Why Do You Exercise?
While you’re thinking about the answer to that question, consider this; most people don’t have any idea why they REALLY exercise.
If you ask them why they exercise, they’ll say things like they want to be healthy, or they want to look good naked, or they need to lose some weight because their doctor said they’d end up with diabetes if they don’t.
Those are surface-level reasons and are only a portion of the truth. The real bummer is that the people who supply these answers have no idea there’s more below the surface.

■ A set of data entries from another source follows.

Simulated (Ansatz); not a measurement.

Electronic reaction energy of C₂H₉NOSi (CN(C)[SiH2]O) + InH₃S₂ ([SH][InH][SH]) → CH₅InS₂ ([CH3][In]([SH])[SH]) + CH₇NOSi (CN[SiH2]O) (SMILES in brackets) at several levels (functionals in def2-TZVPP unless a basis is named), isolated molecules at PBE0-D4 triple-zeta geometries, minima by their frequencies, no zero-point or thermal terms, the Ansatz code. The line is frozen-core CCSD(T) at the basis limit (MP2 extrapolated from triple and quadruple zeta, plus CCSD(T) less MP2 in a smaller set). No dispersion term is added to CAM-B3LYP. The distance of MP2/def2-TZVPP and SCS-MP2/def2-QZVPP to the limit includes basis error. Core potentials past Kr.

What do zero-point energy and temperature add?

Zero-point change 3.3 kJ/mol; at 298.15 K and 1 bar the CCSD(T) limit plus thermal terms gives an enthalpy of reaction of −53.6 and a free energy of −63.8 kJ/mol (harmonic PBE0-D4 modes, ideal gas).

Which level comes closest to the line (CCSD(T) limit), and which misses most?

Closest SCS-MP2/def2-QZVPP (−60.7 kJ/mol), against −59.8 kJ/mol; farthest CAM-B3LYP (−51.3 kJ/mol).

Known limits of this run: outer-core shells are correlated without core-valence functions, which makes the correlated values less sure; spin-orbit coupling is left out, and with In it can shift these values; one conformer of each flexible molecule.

Let’s dig into why only having a portion of the truth is a problem and what people really mean when they say, I want to be healthy, look good, etc.
What Do We Really Mean?
When someone says, for example, “I want to be healthy,” what is health referring to?
Do they want to live until they’re 110?
Do they want to run the Boston Marathon?
Do they want to lower their blood pressure?
If you ask them, you’ll get wildly different answers from person to person, but if you keep digging, you’ll almost always come to the same conclusion.
They want to feel the way they believe a healthy person feels.
For a person that’s currently overweight, that might mean being able to climb the flight of stairs in their home without feeling out of breath or being able to get down on the floor to play with their kids without making sure there’s a piece of furniture nearby to help them get back to their feet.
For a person who’s beat up from old sports injuries feeling healthy again could be having the option to play basketball with their teenage child without having to worry about knee and shoulder pain for the next 48 hours.
Everyone’s definition of feeling healthy is different, and the route required to get from where they are now to where they want to be won’t look like the person in front or behind them in line at the grocery store.
It works the same for those who want to look good naked.
What does that mean?
It’s different for everyone, but ultimately it boils down to feeling confident in their own bodies.
That’s what they want.
That’s the way they want to feel.
The Partial Truth
Why is it a problem to go into fitness with a partial truth?
If you haven’t clearly defined what you want out of your fitness journey, the likelihood that you end up feeling fulfilled and happy with your investment is nearly ZERO.
Think of it like this. If you’re standing on a busy street corner and ask someone for directions do you ask for directions to a specific destination, or do you say something like, “I want to go west; which direction is that?”
“West” is the equivalent of plotting your fitness journey with a partial truth. You can start in the right direction but never know when you’ve arrived.
Knowing the address of your specific destination is the opposite; you know where you’re going, why you want to go there, and when you arrive, there’s no possibility of mistaking it.
This is where something we call “practical fitness” comes into the equation.
What is practical fitness?
In a nutshell, practical fitness is the level of fitness you need to live your life as you see fit and nothing you don’t.
Instead of chasing gym metrics arbitrarily, it’s setting specific goals relative to what you want to be able to do in life.
Adding 20 pounds onto your back squat isn’t likely to improve your quality of life in a meaningful way if you just want to play soccer in the yard with your kids.
Adding 2 more pull-ups probably won’t make you any happier if it doesn’t allow you to hike pain-free with your friends and family.
You need to know the deep truth behind why you exercise because you’ll have no idea what practical fitness looks like for you if you don’t have specific goals and desires to check it against.
On the flip side, when you’ve defined exactly what you want to get out of your fitness investment, and you understand the whole truth behind it, it’s easy to tell whether or not the work you’re doing in the gym is moving the needle in a meaningful way.